Without generalizing too much, there are two things that I know for certain about Liverpool supporters — above all else, we love Adidas trainers and European trophies.
We’re not playing for the one with the big ears that we have all the songs about, but that hasn’t dampened the mood one bit. Since Jurgen Klopp took charge back in October, the Europa League has gone from minor annoyance to a real reason to dream again. It’s not that monotone, cynical optimism either; the charismatic German has this side playing some serious football. The Reds may be going into the meeting with back-top-back champions Sevilla FC with the match finely poised, but for once, there’s no reason to revel in our underdog status.
This one is here to be won.
That, of course, is not to say that we’re going to roll on to lift the trophy. If nothing else, it’ll be a proper match between two teams very much on the top of their game. Say second tier with the wave of your hand all you want, but it’s very rare that a side retains a European trophy and nearly impossible to win it three times on the hop. You can tell that to Unai Emery’s side, but they won’t be hearing it.
“This is an opportunity to play in a third final and win it to change history and to have our names recorded forever and ever is very motivating,” said the Spaniard, speaking to the press ahead of the match. “We are winners, we are the champions and we have the possibility to defend our title,” he continued, sounding confident, but not cocky. “Sevilla does not fail when we are really focused.”
It’s easy to say that the danger man for Los Rojiblancos is forward Kevin Gameiro, who has scored seven and set up a pair in this competition en-route to the final, but the fact of the matter is that the Frenchman isn’t the only one that poses a real threat. The likes of Yevhen Konoplyanka, who nearly joined the club during last years fractious January transfer window, and Steven N’Zonzi, who scored Stoke City’s fifth during the still embarrassing 6-1 loss at the hands of the Potters that closed out our last campaign, both have the chops to compete on the big stage and will need little motivation to get up for this one.

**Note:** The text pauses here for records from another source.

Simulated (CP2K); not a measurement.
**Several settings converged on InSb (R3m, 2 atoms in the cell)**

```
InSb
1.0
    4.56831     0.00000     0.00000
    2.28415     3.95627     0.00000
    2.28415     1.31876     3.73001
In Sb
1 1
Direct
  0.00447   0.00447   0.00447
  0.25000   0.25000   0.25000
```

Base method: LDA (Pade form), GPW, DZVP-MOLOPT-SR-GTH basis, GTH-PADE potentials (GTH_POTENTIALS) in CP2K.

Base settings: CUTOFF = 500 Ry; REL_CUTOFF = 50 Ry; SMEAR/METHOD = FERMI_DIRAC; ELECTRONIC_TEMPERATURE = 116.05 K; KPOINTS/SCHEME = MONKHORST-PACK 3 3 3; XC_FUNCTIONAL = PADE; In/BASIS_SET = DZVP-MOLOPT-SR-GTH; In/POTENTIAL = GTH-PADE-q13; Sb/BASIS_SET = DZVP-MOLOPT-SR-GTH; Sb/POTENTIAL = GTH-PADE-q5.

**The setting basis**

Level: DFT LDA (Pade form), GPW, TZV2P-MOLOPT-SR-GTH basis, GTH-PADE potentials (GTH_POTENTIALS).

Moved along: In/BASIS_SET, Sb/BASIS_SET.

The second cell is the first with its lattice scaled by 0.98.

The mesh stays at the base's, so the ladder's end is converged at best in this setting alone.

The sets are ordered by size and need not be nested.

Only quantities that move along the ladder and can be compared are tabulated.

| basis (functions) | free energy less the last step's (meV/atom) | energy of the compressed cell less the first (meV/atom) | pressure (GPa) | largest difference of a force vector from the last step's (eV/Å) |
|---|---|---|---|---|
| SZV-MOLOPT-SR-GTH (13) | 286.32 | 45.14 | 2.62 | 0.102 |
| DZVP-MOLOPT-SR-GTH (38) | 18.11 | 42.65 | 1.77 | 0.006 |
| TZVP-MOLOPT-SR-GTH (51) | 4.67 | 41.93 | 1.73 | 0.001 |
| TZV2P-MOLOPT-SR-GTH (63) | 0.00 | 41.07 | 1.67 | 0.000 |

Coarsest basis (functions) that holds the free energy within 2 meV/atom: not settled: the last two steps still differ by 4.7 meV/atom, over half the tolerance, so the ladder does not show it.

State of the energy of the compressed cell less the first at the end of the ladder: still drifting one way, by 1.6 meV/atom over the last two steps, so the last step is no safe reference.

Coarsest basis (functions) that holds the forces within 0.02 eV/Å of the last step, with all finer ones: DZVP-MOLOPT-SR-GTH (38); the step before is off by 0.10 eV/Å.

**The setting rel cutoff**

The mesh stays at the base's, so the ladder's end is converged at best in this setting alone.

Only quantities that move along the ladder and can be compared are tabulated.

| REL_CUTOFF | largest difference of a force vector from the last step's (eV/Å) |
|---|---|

Despite this being their first European final since losing out to AC Milan in the Champions League back in 2007, Liverpool remain a scalp worth…well…scalping. A miraculously dramatic run to the final has done nothing to tarnish the mystique that’s surrounded them since rising to prominence under Bill Shankly and Bob Paisley all those years ago, and under Klopp, they’ve found a manager to carry on that tradition.
The team might not pick itself, but after making mass changes to the side that closed out their domestic campaign against West Bromwich Albion at the weekend, it’s expected that the Reds manager will recall almost all of the players that drew with Chelsea a week ago. Daniel Sturridge should lead the line despite Divock Origi coming back into contention, the attacking trio of Philippe Coutinho, Adam Lallana and Roberto Firmino will be in support, Emre Can will partner stand in skipper James Milner in the middle of the park as captain Jordan Henderson waits in reserve and a backline of Nathaniel Clyne, Dejan Lovren, Kolo Toure and former Sevilla fullback Alberto Moreno will be the last line of defence ahead of Simon Mignolet.
At least it should be something like that. Right now, it hardly matters. With my nerves already jangling, that old feeling is back; a mix of gut wrenching anxiety and Christmas morning anticipation. Neither side has lost when they’ve made it to the final the of the Europa League / UEFA Cup, but all that changes tomorrow as we look to add a 12th European trophy to our already well stocked cabinet.
You can talk about Champions League places and all that all you want, but I’m here for the silverware. That’s what matters; it’s always what matters and the scene is a familiar one. The brand with the three stripes will be well represented in the stands with the Liverpool supporters expected to double their Spanish counter parts on a two to one margin in the Swiss capital — it’s those Scousers again, isn’t it? You’re damn right it is.